Even this does not begin to explain the complexity—for in real life, at least, most people change, at least subtly, when they are with different people. The changes can be pretty major—I remember well my summer as a performer at the Sundance Summer Theatre in Utah. I was a 19-year-old trying to convince myself and others that I was a man, so with the other performers I became at least as profane—nay, foul-mouthed and filthy-minded—as the most immature of them. I worked hard to develop some fluidity and cleverness in my vulgarity, and won my share of laughs from the others. Yet during this whole time I lived with my parents, coming down the mountain at insane speeds late at night, only to end up in a home where certain words were simply never said. And I never said them. Not once did I slip and speak in front of my family the way I spoke constantly in front of the other performers at Sundance. This was not by any herculean effort, either. I didn't think about changing my behavior; it simply happened. When I was with my parents I wasn't the same person.

I have seen this time and time again with my friends, with other family members. Our whole demeanor changes, our mannerisms, our figures of speech, when we move from one context to another. Listen to someone you know when they pick up the telephone. We have special voices for different people; our attitudes, our moods change depending on whom we are with.

- Orson Scott Card (Introduction to 'Speaker for the Dead')
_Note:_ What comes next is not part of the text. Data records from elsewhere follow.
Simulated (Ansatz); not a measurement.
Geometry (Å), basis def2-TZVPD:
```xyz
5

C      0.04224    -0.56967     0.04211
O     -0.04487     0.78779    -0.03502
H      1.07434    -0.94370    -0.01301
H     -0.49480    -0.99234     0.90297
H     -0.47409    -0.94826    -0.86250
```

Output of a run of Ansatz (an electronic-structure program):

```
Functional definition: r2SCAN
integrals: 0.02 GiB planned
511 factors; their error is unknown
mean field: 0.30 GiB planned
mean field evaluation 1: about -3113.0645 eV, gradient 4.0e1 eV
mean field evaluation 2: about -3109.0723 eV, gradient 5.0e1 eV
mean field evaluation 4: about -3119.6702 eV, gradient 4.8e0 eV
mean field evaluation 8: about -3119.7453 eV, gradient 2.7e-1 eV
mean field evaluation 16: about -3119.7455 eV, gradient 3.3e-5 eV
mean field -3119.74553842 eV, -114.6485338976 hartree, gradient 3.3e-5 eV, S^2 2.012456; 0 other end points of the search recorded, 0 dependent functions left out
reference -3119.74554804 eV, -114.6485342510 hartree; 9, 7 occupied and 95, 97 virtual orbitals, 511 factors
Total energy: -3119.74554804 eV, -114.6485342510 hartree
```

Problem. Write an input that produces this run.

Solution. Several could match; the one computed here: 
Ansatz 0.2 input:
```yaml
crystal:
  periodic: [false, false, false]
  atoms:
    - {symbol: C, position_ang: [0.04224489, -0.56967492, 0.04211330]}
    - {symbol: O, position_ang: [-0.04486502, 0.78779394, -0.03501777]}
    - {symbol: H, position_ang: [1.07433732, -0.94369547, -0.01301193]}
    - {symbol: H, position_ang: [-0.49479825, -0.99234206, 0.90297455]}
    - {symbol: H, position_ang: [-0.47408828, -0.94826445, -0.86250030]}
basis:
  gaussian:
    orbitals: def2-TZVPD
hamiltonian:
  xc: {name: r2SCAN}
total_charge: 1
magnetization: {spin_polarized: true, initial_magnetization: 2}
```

an elegant solution to the search for identity.
the question to ask is not "which is the real me?", because all of them are!

then again, maybe i am only truly myself when i am with myself.
how many of us bare ourselves fully to the world when we deal with the people around us? there are sides of me even my family doesn't see but complete strangers do.
then, how far should we go? too much, and you might find your trust misplaced. too little, and you're a social misfit, or a plastic figure with a plastic smile.

and the search continues.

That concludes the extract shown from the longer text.